Thx for the Info, i already install the new firmware and use two small heatsink units without any fans, not yet.
Seems i should overthink my solution
best
A guy I spoke to is running his Raspberry Pi 4 Model B in a GeeekPi Acrylic Case with a Noctua 40mm 5v fan fitted and he reports the operating temperature to be ~35'C when idling at the command prompt. That's without any heatsinks fitted at all.
Apparently, so I'm told, the Noctua 40mm fan is very efficient and quiet. I'm looking to get one.
This seems like the best thread to make acknowledgements, so:
I installed slackwarearm -current on an RPi 4 today - successfully! I've already learned a wrong way and the right way to update the kernel.

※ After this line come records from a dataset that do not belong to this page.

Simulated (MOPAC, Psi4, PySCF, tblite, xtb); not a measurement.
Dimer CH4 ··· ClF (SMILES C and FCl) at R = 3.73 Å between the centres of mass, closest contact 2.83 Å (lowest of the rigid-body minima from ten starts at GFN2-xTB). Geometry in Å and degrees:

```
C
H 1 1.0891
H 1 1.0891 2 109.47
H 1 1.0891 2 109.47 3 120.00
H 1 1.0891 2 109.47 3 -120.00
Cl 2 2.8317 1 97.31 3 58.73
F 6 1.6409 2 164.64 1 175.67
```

A big thank you to all of you who made that possible: Pat, of course; MoZes for Slackware ARM; and exaga for SARPi.
Also to anyone I've missed - others who contribute directly to Slackware and to Slackware ARM, are named on arm.slackware.com and sarpi.fatdog.eu, and post here on LQ.
This seems like the best thread to make acknowledgements, so:
I installed slackwarearm -current on an RPi 4 today - successfully! I've already learned a wrong way and the right way to update the kernel.
A big thank you to all of you who made that possible: Pat, of course; MoZes for Slackware ARM; and exaga for SARPi.
Also to anyone I've missed - others who contribute directly to Slackware and to Slackware ARM, are named on arm.slackware.com and sarpi.fatdog.eu, and post here on LQ.
TKS
Hi! Good that you're using Slackware ARM on the RPi4. Absolutely wonderful combination. Isn't it? You've certainly done yourself [and the RPi4] a great service!
Thanks for your thanks. I just think it's so cool that Slackware runs exceptionally well on any device and all gratitude to Patrick, the Slackware Team, and especially MoZes for the ARM port.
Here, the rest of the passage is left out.